The Centre Will Not Hold explores the life of the famous Joan Didion – professional observer and cultural spectator. The film gives only a small window into the complexity of her mind and the space in which she processes and understands the world, which stems from her capacity to sit above everything that is happening around her and just observe. From writing for Vogue, to war journalism, to her famous novels – from watching a child do acid, to reporting on the first gulf war – Didion is as prolific as she is insightful and majestic in her writing. Throughout the documentary she gives her first hand perspectives on love, relationships, motherhood, and grief – beautifully articulating it as “a place we do not know unless we’ve been there.” A beautiful woman, and an incredible film.

Thithi is a 2015 Kannada film from India that begins with the death of 101-year old Century Gowda, and follows his family as they prepare for his funeral celebration 11 days later. The story-line focuses on 3 generations of his descendants, as his son, grandson and great-grandson are caught up in individual dramas related to the impending funeral as well as their own personal aspirations. His son Gaddappa, an elderly wanderer, absconds with a traveling family of shepherds, his grandson Thammanna hatches an elaborate plan to claim the family land for himself, and his great-grandson Abhi becomes enamored by a young shepherd girl whom he pursues doggedly. Filmed using non-professional actors recruited from villages in the southern Karnataka state of India, Thithi is a humorous and enjoyable portrait of life in a rural part of South Asia rarely seen by the world-at-large. As a realistic slice-of-life, the film gives the viewer an outsider’s glimpse into not just the lifestyle of many residents of rural India, but also their elaborate customs and rituals related to death according to Hindu tradition. Thithi is the type of film that moves at its own deliberate pace, but ultimately provides a winning experience in both its storytelling and its cultural significance.
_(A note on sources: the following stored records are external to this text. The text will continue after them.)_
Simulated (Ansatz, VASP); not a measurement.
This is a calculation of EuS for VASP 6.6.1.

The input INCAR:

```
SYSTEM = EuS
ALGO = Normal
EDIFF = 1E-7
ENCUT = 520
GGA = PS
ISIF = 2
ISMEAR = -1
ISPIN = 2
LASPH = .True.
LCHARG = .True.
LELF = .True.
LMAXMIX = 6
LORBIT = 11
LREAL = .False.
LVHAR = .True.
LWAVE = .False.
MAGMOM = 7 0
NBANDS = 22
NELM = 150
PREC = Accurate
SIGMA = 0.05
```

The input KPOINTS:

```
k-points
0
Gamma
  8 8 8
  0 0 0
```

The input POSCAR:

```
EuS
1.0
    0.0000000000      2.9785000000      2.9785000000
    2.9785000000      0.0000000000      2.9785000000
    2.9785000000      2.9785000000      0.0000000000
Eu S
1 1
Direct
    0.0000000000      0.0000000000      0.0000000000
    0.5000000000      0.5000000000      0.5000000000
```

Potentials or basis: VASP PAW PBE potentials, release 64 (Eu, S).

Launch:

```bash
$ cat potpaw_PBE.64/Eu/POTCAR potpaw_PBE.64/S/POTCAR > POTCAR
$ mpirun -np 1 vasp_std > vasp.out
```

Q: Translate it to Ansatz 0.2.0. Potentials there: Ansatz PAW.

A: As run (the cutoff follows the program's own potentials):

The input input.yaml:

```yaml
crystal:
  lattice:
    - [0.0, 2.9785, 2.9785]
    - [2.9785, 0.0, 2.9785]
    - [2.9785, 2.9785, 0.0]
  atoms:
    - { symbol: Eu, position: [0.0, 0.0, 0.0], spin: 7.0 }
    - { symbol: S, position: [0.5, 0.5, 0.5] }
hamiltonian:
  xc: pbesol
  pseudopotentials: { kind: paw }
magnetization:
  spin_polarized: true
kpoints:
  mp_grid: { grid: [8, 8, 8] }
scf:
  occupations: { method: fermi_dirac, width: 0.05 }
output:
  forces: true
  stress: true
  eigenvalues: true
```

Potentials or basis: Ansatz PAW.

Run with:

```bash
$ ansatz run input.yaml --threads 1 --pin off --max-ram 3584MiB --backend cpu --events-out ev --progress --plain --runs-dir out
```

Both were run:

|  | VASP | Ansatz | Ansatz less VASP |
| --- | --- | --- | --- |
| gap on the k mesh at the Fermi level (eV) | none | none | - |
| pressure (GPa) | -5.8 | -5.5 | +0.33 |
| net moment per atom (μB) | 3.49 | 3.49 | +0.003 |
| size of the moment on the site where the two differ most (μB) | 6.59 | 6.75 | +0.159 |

As the value of ivory appreciated by the Chinese middle-class, the demand for it has skyrocketed. This brought elephants to a dire outlook: extinction in as early as the next 15 years. “Traders in ivory actually want extension in elephants, the less elephants there are the more the price rises” as one of the commentators in the film says. To bring awareness to this threat, filmmakers went undercover for 16 months and followed the ivory from where it was stolen to where it hits the shelves of Hong Kong. The result is a genuine thriller, far more gripping than you’d expect from a documentary. It portrays the brave and hopeful men and women trying to combat these atrocities, the battle they may be losing, and all the obstacles they face. An extremely important watch.